It is unlikely that you will ever need a full sized neutral, but since you don't have any way to know, and the additional cost is not that much overall, I would run something at least well above the bare minimum.

A lot really depends on who you are running it for, what they anticipate doing with the space, and how cost sensitive they are.

Since you don't have any information on what loads will be connected just how did you come up with 100A in the first place?
 

edward

Senior Member
Location
CA
Occupation
Electronologist
Assuming the OP installation is for a dwelling with 120/240V system, The feeder is basically a multiwire circuit.

So, Lets assume future loads will be 120V only and the total connected load will be 20KW, and further assume that all of the loads will be ON at the same time. The maximum neutral current will be around 43Amps.

Am I not seeing this correctly??
 

petersonra

Senior Member
Location
Northern illinois
Occupation
engineer
Assuming the OP installation is for a dwelling with 120/240V system, The feeder is basically a multiwire circuit.

So, Lets assume future loads will be 120V only and the total connected load will be 20KW, and further assume that all of the loads will be ON at the same time. The maximum neutral current will be around 43Amps.

Am I not seeing this correctly??

If all the loads are 120V and they are all on at the same time and they are balanced by line, than the neutral current would be zero.

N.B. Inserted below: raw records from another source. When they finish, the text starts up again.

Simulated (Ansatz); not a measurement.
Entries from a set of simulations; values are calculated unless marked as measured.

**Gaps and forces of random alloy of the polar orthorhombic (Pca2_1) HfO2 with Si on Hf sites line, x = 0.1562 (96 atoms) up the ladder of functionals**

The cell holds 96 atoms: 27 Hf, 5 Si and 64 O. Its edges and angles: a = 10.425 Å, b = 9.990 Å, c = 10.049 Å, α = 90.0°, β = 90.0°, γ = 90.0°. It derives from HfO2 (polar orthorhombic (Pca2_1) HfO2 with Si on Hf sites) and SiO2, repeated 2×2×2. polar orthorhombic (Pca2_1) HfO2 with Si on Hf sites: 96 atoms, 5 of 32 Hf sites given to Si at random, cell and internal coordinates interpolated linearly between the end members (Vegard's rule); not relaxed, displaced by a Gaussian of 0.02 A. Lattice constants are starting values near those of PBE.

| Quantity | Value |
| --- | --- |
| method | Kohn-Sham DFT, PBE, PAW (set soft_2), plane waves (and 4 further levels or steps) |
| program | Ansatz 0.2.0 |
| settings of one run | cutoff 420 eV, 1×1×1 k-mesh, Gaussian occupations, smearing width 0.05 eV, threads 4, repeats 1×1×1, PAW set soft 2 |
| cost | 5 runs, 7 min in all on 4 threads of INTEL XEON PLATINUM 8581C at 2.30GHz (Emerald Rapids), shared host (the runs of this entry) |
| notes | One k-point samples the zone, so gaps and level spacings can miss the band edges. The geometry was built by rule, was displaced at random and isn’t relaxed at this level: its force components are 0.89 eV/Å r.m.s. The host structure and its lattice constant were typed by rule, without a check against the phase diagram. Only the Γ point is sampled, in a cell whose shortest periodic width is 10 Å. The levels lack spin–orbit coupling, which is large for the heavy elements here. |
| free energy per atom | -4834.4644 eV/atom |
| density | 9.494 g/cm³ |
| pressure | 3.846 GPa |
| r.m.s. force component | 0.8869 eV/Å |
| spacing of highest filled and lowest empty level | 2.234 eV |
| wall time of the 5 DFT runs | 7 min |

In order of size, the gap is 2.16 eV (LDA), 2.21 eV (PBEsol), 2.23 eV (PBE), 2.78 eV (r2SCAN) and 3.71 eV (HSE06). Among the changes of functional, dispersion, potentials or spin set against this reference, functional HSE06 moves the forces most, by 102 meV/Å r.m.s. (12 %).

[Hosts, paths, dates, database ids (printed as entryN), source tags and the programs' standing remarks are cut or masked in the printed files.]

The thing is that with 120V circuits there is a potential to have just the loads on one line on at a particular instance. in that case you would have 100A neutral current.
 

crtemp

Senior Member
Location
Wa state
There will be at least one 240 volt welder circuit and various other 120 volt circuits. I guess I will just pull a 1/0 neutral with it. Thanks for all the replys!
 

suemarkp

Senior Member
Location
Kent, WA
Occupation
Retired Engineer
Any 240V only appliance would allow you to reduce the neutral. But I woould not since your feeder is so long. The voltage drop of a 1/0 neutral (and the ungrounded conductor) at that distance will kind of suck if you end up with a decent amount of unbalanced load. Making the neutral smaller will just make it worse.